1. Untangling the tailbacks: If USC really is a power-running team, it would be nice if they could have one ball carrier step to the front. Thus far, the Trojans have had three different tailbacks as leading rushers. With Marc Tyler limited with a hip-flexor injury in practice last week, it might be another week to shine for fifth-year senior Allen Bradford. Then again, the Cougars may not have anyone fast enough to catch freshman Dillon Baxter.
2. Stopping the bleeding: This Trojan defense has not proven skillful at forcing turnovers and the offense, against Minnesota, looked sloppy with the ball at times. If USC can keep the ball to itself and maybe pry one loose from WSU, it could turn this game into a nice, orderly rout where nobody gets hurt and everybody makes their flights back to L.A.
3. Trusting the twos: If I were Lane Kiffin, I wouldn't have much faith in the second units either. In two of the games, the second-team offense has turned the ball over late in the game. In all three games, the backup defense has yielded a touchdown inside the final three minutes. That's probably why this week's line opened at USC minus-24, but quickly moved to 21. There's no reason USC shouldn't be able to beat WSU primarily using backups unless, that is, they keep performing as they have been.
4. Kicking the dang ball: This coaching staff apparently thinks it has outsmarted every other football coach in America, because it continually defies the percentages and tries two-point conversions that don't work. The Trojans failed on three of them against Minnesota (see above note, about not covering spreads).

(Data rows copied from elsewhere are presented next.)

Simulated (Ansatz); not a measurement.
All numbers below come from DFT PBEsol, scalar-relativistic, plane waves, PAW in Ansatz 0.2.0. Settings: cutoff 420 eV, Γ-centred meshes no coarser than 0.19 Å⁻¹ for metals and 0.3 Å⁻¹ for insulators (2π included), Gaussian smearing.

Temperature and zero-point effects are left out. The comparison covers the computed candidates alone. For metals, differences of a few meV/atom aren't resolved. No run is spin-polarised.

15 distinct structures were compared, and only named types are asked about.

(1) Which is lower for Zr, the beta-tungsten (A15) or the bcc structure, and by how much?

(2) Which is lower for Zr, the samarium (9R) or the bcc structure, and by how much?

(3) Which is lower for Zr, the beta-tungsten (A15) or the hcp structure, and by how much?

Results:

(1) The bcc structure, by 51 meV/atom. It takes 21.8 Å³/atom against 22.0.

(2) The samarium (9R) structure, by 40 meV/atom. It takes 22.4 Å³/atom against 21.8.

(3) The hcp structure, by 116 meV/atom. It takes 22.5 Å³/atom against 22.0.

5. Charting the Cougs: In a game like this, you can usually tell early on how the underdog team is treating it. If the Cougars seem tentative and are making conservative play calls, they probably are playing to keep it close. If they're hitting hard on defense and trying some innovative things on offense, they might feel they have a chance at the upset. Talk about a good way to jump-start your program.